Wednesday, July 28, 2010

Economic Recovery Anything But Durable

While investors are drinking the Obama Administration's Kool-Aid and popping champagne corks over the slew of optimistic earnings reports and guidance, the economy continues to quietly deteriorate.  This morning we were treated to another disappointment:  durable goods.  Add to that the ongoing weakness in real estate and sub-par retail sales and it's hard to understand the unbridled optimism that has suddenly gripped the markets.

Not that economic statistics are a good barometer of future market prices.  Like earnings, they are backward looking and generally have ZERO predictive value.  Markets typically turn well before the economy and corporate earnings.  So, what's my beef?

The main problem with these economic data is that they are occurring in the middle of a so called "recovery" and one that began more than a year ago.  At this stage, we should be seeing growth in employment, sales, economic output and an increase in taking on credit.  None of those are happening. 

Durable Goods came in well below expectations.  The always wrong consensus had them rising about a percent.  They declined by a percent. 

Housing starts peaked in the 2005-2006 period at above 2 million units.  From there, they dropped to about 500,000 at the bottom of the financial meltdown of 2008-2009.  Since then, they have merely bounced around the lows.  No material recovery in more than a year.  We have not experienced the current low levels in decades.

June real retail sales rose at a 3.7% year-to-year pace, down from May’s revised 4.8% and from the first quarter's growth rate of 6.6%.

According to ShadowStats, adjusted for inflation, retail sales in May and June fell at an annualized pace of 7.6%.  Compared to the peak in 2008, retail sales are still down 10%.  If that pattern continues into the current quarter, a contraction in real third-quarter 2010 GDP would be a good bet.

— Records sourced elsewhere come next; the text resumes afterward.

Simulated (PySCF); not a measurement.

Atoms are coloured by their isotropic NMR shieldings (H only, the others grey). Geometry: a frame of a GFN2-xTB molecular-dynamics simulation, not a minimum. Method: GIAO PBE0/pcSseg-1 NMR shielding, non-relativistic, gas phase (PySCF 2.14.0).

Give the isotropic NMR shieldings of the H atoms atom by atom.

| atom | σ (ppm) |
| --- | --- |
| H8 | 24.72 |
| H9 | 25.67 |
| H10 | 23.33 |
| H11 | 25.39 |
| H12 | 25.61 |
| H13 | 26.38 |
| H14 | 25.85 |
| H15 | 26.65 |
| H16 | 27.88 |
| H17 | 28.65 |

What makes the economic sluggishness so worrisome is that it comes after the orgy-like expenditures and bailouts from the Obama Administration and near-zero interest rates.  The Federal Reserve is pretty much out of bullets.  The Obama Administration is out of bullets.  Can you imagine how difficult economic conditions might become now that all the stimulative measures have already filtered through?

On Friday, the first estimate of Gross Domestic Product will be reported.  Consensus estimates are for a 3.5% advance.  That number would seem way too optimistic and sets up the market for a major surprise.

Don't get me wrong.  Rising corporate earnings are great.  They prove that corporate America can make the necessary adjustments to cope with the very harsh economic conditions.  A victory for capitalism.  But, if we are about to enter the "second-dip", tomorrow's earnings will come under renewed pressure.  So, using this one data point in the absence of context will prove quite misleading and cause investors to make poor decisions.